The EU’s Response to Terrorism in North Africa

The events of the Arab Spring have brought many changes to North Africa and the Middle East. However, it is yet to be seen whether the struggles of North Africans will bring about meaningful positive democratic change in the region.


On the one hand, North African terrorist groups were mostly left on the sidelines during the protests that swept North Africa. Yet, on the other hand, a side effect of these events is that significant quantities of weapons have been smuggled out of Libya and may have found their way to rebels and terrorists. This has contributed to the destabilisation of the Sahel region of Africa, which is an area already beset by a number of problems, including a food crisis, terrorism, and now rebellion. Mali – previously one of the few examples in the region of a reasonably stable democracy – has emerged as a victim of a rebellion, with the northern part of the country being controlled by rebel factions whereby this instability is being exploited by drug-traffickers, Al-Qaeda, and other Islamist fighters.
In 2012, Europol (the European Police Office) reported in its Terrorism Situation and Trend (TE-SAT) Report that “the ability of al-Qaeda core in Pakistan to direct terrorist attacks abroad has likewise lessened in tandem with the isolation of the al-Qaeda hierarchy in the Pakistan region. Whilst bin Laden was arguably a figure of increasingly peripheral importance, the ongoing Arab Spring developments in the North African and Middle East region are currently more significant”. Therefore, although the remnants of Al Qaeda in South Asia still do pose a threat to Europe (probably mostly to the UK), the European Union (EU) is currently focusing its efforts on the more pressing situation in North Africa.

“It is worth noting that AQIM is yet to manage an attack on the European continent, but it has often been suspected that it has criminal links in Europe and is well-known to kidnap Westerners in North Africa for ransom money.”

With regard to terrorism specifically, Al Qaeda in the Islamic Maghreb (AQIM) has emerged as a threat to France and Spain in particular. It is worth noting that AQIM is yet to manage an attack on the European continent, but it has often been suspected that it has criminal links in Europe and is well-known to kidnap Westerners in North Africa for ransom money. Europol suspect that AQIM (and the Nigerian Boko Haram) have been able to strengthen themselves because of the availability of weapons and the generally weak governance in the North African region. Even so, it has been suggested more than once that France and the US have overplayed the threat of AQIM for their own strategic reasons. In addition, Algeria and Mauritania are keen to be thought of as allies in fighting terrorism.

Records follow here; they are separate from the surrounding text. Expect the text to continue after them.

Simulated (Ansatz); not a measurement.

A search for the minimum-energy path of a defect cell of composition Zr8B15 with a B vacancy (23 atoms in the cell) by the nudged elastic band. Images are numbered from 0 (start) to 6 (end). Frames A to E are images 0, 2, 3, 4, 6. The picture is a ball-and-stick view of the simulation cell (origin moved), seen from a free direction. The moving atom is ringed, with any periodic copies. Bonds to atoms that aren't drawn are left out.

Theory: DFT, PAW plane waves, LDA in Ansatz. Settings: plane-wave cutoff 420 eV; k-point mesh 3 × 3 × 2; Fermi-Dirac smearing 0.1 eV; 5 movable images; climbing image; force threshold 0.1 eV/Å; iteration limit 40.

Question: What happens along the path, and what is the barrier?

The EU has attempted to co-operate with North African countries in the past, labelling Algeria and Morocco as ‘priority’ countries for counter-terrorism assistance following 9/11. However, these efforts were not always successful because they preferred to maintain their bilateral relations with France and Spain. Whether fact or fiction, the EU has reacted to the apparent threat in the Sahel with a Strategy for Security and Development, considering them two sides of the same coin. The EU has initiated a new project called EUCAP Niger to combat terrorism, which will provide civilian and military experts to help build up local capacity to fight terrorism, but with liaison officers also placed in Nouakchott (Mauritania) and Bamoko (Mali). The EU has for several years been one of the key actors in the region, and the Sahel may be an area where the “EU leadership… is the most credible, capable, and potentially decisive”. In short, this is a region in which it is quite possible that the EU could come to play a significant role in the future.

“But, most importantly, the EU and European governments should be careful not to contribute to re-installing the oppressive regimes of yesteryear in the hope of providing security in the region and should instead adhere to the will of the region’s people.”

Overall, the direction that North African countries take will be for the future to decide. What is clear is that the turmoil caused by the uprisings in North Africa has had the unfortunate side-effect of contributing to the destabilisation of the Sahel area to the south, which was already beset by problems. The EU has endeavoured to become an important actor in the region, both in security and development matters. With this in mind, it can only be hoped that the EU can indeed be a credible and capable actor in the region; after all, problems in North Africa could have many potential spill-over effects on Europe. But, most importantly, the EU and European governments should be careful not to contribute to re-installing the oppressive regimes of yesteryear in the hope of providing security in the region and should instead adhere to the will of the region’s people.

If the West does not learn this lesson, Western responses may simply perpetuate the existing problems and create a vicious circle of anger that could have detrimental consequences for all.